Some years ago, in the days before smartphones and TikTok, I travelled to Europe and North America researching how other countries included agriculture in the school curriculum.
My Nuffield scholarship took me from the bright lights of San Francisco to the prairies of the Midwest.
It was in Kansas that I first heard the term “voluntary check-off”. My attitude to the levy (check-off) that we paid back home on each tonne of wheat and every lamb we sold changed from that day.
Kansas beef farmers and the Canola Council of Canada were just two examples of farmer groups I met who voluntarily paid a levy to further their sector.
In both cases, the farmers recognised and appreciated the strength of pooled funds to create a collective common goal.
Both groups wished for more investment in promotion, education and careers services on behalf of their sectors.
Until then, I had always regarded the levies that were collected on our grains and lambs to be a tax.
Since meeting those farmers in Kansas and Manitoba, I began to value it as part of our budget to fund research, reputation, exports, marketing, skills and personal development.
Today, the headage payments of 60p on a lamb, 85p on a pig, and £4.05 on a beef animal are not incidental, nor is the 46p on a tonne of cereals or 0.06p on a litre of milk, but used wisely they represent excellent value.
The “check-off” on 1,000t of wheat is £460, or less than 0.25% of sales.
Perhaps it is because AHDB is a non-departmental government body that many farmers in the UK still regard their levy as a tax, which I could understand if you neither access nor value its work.
But I see the AHDB as a vehicle for vital industry investment that we cannot do as individuals. Scale and apolitical independence are precious.
A year ago, both the potato and horticulture sectors voted against continuing their levies. It was feared that the remaining AHDB sector boards could disappear.
In response, Defra secretary George Eustice threw down a gauntlet to see if the AHDB is up to the task of change, resulting in the upcoming “shape the future” consultation.

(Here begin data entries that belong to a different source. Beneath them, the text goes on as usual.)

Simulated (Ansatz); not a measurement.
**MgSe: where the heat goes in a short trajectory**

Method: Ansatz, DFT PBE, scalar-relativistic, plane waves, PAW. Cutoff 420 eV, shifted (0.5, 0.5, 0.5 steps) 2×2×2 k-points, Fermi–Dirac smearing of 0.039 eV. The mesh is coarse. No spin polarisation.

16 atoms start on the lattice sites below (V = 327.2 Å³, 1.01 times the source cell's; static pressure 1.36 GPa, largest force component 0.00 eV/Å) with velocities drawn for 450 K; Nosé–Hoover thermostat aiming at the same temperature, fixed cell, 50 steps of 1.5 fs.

It will ask levy payers what is important to them, what they value, what they need the AHDB to do more of, or less of, and so on. If you haven’t signed up to take part, I would encourage you to do so.
The more levy payers involved, the greater the value of the outcome.
Since my travels, I regard a careers presence that effectively attracts future talent and competes with other industries as crucial.
Why? Because there is a huge shortfall in retention and new talent, and all levy payers should have skin in the game. We can’t do it effectively as individuals.
So this will be high on my priority list in the consultation.
Some farmers may take a different view. Spending on promotion or access to markets may be more important to them. Others may regard investment in new breeds or varieties as its role.
What I can say is that, unless we help shape the AHDB, we have only ourselves to blame if it doesn’t deliver for individuals, businesses and sectors.